Starhawk April 28th, 2005 05:31 PM

Re: Atmosphere conversion?
 
Quote:

Suicide Junkie said:
I think you're far overestimating the requirements here.

You technically need only a single transport to make the rounds, and it only needs to visit each planet once.
All of the transports that you normally have to ferry units to the front lines can bring 1m breathers along for the ride back.

No interruptions to ship production, at all.

He's talking small transport aka at most maybe 200 million people now let's take into account that you have to have both the population to drop on planets and the cargo space to hold the population you are transfering, now most systems have a population of well over 200 million!

Heck in my current game, wherein I am moving all alien species off their native worlds to sphereworlds as part of the roleplay, and i have a transport fleet numbering 15 that is having problems evacing the populations of those systems. And 5 of them are just for transporting aliens OFF world, not taking into account the other 10 which are loaded with populations to transfer to these worlds.

The average evac for me of a single system takes about three turns, with 5 totally empty ships ferrying populations from world o sphereworlds and the other ten transporting populations and transferring them.

douglas April 28th, 2005 06:49 PM

Re: Atmosphere conversion?
 
Who said anything about safely transporting the previous inhabitants to another world? Just dump them out the airlock. One turn per planet is all it takes with just one transport, and can be done at the same time as the dropoff. If you're not concerned about roleplay, there is absolutely no negative effect for doing this besides losing the usually inconsequentially small population bonus to production and construction rates.

Slick April 28th, 2005 06:51 PM

Re: Atmosphere conversion?
 
My small transports can carry 450M; that's using a MC, engines, QR and solar sail with the rest of the space taken up by Cargo Bay III's. Occasionally the transports do need to dump excesss population, but this can usually be coordinated easily enough. There's always the option to jettison them to make room, but I usually don't do that.

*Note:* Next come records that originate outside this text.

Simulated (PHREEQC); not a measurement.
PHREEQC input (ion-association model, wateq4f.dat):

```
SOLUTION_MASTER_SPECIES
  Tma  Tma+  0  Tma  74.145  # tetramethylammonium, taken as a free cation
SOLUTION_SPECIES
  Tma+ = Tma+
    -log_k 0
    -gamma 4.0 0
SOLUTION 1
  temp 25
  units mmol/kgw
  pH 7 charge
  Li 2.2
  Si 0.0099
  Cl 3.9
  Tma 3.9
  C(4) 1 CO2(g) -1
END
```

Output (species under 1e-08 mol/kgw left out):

In a normal game I routinely have transports which carry 3-4 different breathing populations, once I get them. By (D)ropping all population at the destination, each different species will multiply on the planet at the end of the turn, thus ensuring that there is always >1M of each kind on the planet (unless the planet gets filled). Then I load all non-breathers onto the transport, which undomes the planet, give the planet whatever orders desired and order the transport to (D)rop the population at the next planet. Rinse, repeat. Occasionally the transports are redirected to a different planet to offload accumulated species of one kind or another. Works like a champ. One thing I do to make this more efficient is that if I am colonizing a non-breathing planet, I just put 1M pop on the colonizer. This minimizes the excess population at the point of undoming. Another thing I do is keep a transport with all the different species over the planets where I am building colonizers. This way I can load the correct population onto the colonizer before giving it orders to colonize. This creates an undomed colony from the start. Another option is to first send the colonizer to a planet with the correct population then give it the order to colonize the target planet. Kinda the same outcome using that method.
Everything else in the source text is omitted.